Whenever I visit a place with Unitarian historical connections I find it is always instructive to see what Alexander Gordon made of things first. Gordon was a meticulous historian with remarkable skills which included an extraordinary ability to learn and read a vast number of languages. Consequently even though much of his writing dates back 140 years his work retains valuable insights and is often the base line for much of the research that came after. This is especially true for his work on continental Unitarianism where his research and reading across many sources and in many obscure archives and library has been repeated by very few English-speaking scholars ever since.

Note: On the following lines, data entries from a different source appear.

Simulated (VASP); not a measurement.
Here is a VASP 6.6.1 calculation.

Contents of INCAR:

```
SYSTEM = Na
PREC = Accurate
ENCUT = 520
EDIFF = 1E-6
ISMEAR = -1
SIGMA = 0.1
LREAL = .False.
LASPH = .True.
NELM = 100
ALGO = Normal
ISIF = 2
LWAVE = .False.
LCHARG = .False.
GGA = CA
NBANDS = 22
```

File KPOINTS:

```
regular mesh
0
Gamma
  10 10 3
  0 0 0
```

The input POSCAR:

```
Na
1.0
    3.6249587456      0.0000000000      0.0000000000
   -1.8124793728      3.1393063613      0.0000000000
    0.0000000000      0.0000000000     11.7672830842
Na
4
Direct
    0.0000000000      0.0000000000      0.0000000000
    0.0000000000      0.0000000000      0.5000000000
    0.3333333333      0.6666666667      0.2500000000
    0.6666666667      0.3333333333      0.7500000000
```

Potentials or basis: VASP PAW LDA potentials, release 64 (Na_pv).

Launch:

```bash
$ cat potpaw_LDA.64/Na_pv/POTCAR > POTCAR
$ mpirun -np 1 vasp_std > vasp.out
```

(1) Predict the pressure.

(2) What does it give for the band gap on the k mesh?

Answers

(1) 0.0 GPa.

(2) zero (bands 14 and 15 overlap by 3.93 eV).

I am very grateful to Sue Killoran, the librarian of Harris Manchester College, Oxford, for providing me with copies of two letters he wrote to the Christian Life while travelling around Poland in 1879. The first letter concerns the grave of Fausto Sozzini/Faustus Socinus. Alexander Gordon was, quite probably, the first person from Britain to visit this site, this was in August 1879. His journey to get there was rather more convoluted than ours, we travelled in an air conditioned coach from Kraków in about two hours, on what might now almost be called a well trodden pilgrim route. Gordon first of all had to identify the spot. He made ‘fruitless enquiries’ in Kraków and Breslau (now Wrocław) but eventually found Lusławice on a military map. The nearest railway station was at Bogumilowice some twelve miles away, but he got off the train at Turnow, sixteen miles away, and visited the grave by walking a circuit out to Lusławice and back to Bogumilowice.  A round trip, according to his own reckoning, of 28 miles. But, he said, “It was a fine walk, through a charming country, and the fatigues of the road were abated by a friendly lift for some five miles given me by a hospitable Jew.” Gordon was able to meet up with the Catholic priest in the nearest town of Zacliczyn who cheerfully offered to be his guide to the tombstone of Sozzini.

Socinus Grave Front right view 01

Sozzini’s memorial today

Of course, this is the tombstone rather than the site of the actual grave of Sozzini. Gordon was of the opinion that the site which he visited was the original site of the Lusławice Arian church, what he calls the Oratorium, but what survived of his grave was brought there some years after his burial.

Socinus Grave pilgrims 01

Pilgrims at the memorial (This photo and the top photo by Sue Steers)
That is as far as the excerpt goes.